A window of opportunity with 403(b)s

Employers seem to be more comfortable with the increased regulations of the 403(b) retirement vehicle that took place in 2009. As such, industry insiders say 2014 is shaping up to be one of the busiest for these plans yet, according to levels of request for proposal activity and contract consolidations.

The 2009 adjustments to 403(b)s — which are tax-deferred, defined contribution retirement savings programs available to employees of public schools, non-profit entities and some clergy members — were the first in more than 40 years. They led to a significant increase in responsibility for employers that use them and concerned some employers about increased oversight and penalties, explains Thomas J. Scalici, CEO at Bethlehem, Penn.-based Cornerstone Advisors Asset Management Inc.

Non-profits are resistant and slow to change, but with the rules more than five years in place “[employers] realize the extent of their responsibilities and liabilities,” Scalici says. “Like they have done in other aspects of their business, they realize they need the help of a specialist who can guide them in decision-making on all aspects of their plan.”

This creates an opportunity for advisers who are moving into space and realizing working with the vehicle is not that different than working with 401(k) plans. “Today 403(b) plans are essentially 401(k) plans as there are numerous rules and regulations that employers at the various tax-exempt organizations have to follow in overseeing the 403(b) plan,” says Alex Assaley, lead adviser at Bethesda, Md.-based AFS 401(k) Retirement Services LLC. “They generally [don’t] have the time or resources and are looking for an outside expert to help them navigate all these complex rules and regulations.”

Scalici says his company has seen more activity in 403(b)s so far in 2014 than any other previous year. That, he believes, is driven by several important realities, including increased auditor attention on the plans and fee disclosure rules that have created more transparency around pricing. Employer benefit committees, he explains, are watching what they spend on such retirement vehicles and seeking out advisers now more than ever to help with that bottom line.
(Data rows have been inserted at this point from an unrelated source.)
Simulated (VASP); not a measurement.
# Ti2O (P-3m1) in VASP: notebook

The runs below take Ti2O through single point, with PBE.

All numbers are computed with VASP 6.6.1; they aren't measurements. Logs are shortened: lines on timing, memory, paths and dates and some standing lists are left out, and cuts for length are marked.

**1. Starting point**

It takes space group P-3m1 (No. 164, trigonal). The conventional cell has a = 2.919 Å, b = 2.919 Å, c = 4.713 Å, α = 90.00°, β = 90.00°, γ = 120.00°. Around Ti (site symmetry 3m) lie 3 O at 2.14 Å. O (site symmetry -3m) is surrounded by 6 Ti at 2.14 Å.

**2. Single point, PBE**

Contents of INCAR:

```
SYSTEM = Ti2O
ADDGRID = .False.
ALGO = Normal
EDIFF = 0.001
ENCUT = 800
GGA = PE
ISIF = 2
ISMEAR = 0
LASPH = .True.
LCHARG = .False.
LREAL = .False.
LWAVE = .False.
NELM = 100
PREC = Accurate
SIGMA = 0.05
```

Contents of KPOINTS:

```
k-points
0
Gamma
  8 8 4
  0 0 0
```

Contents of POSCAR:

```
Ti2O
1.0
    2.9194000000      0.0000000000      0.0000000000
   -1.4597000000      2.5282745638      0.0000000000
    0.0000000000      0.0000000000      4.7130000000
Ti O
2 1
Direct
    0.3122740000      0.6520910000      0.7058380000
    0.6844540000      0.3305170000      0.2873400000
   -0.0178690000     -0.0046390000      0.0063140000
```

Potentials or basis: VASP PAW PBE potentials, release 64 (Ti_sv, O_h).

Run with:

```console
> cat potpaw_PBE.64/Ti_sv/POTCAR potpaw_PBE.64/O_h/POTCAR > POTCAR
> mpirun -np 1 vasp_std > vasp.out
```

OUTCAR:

Aaron Friedman, national practice leader, tax-exempt at the Principal Financial Group says his company has also seen an increase in the activity around the plans since the regulations were changed.

Small HR

At the time of the change in 2009, most employers had no formal plan governance in place and most had small human resource staffs. The firms simply didn’t, and still many don’t, have the manpower to do plan governance on their own, says John Guido, principal at Stamford, Conn.-based Retirement Research Inc. He adds: An adviser is just who these employers are looking for.

“They heavily rely on advisers who do have that expertise,” Guido adds. “You have smaller plans in an environment with greater compliance and frankly these plan sponsors and advisers are taking up the mantle to help with fiduciary responsibilities.”

It is time for advisers to look at this market and should know that it’s not that different than the 401(k) market, Guido says, echoing Assaley’s comments.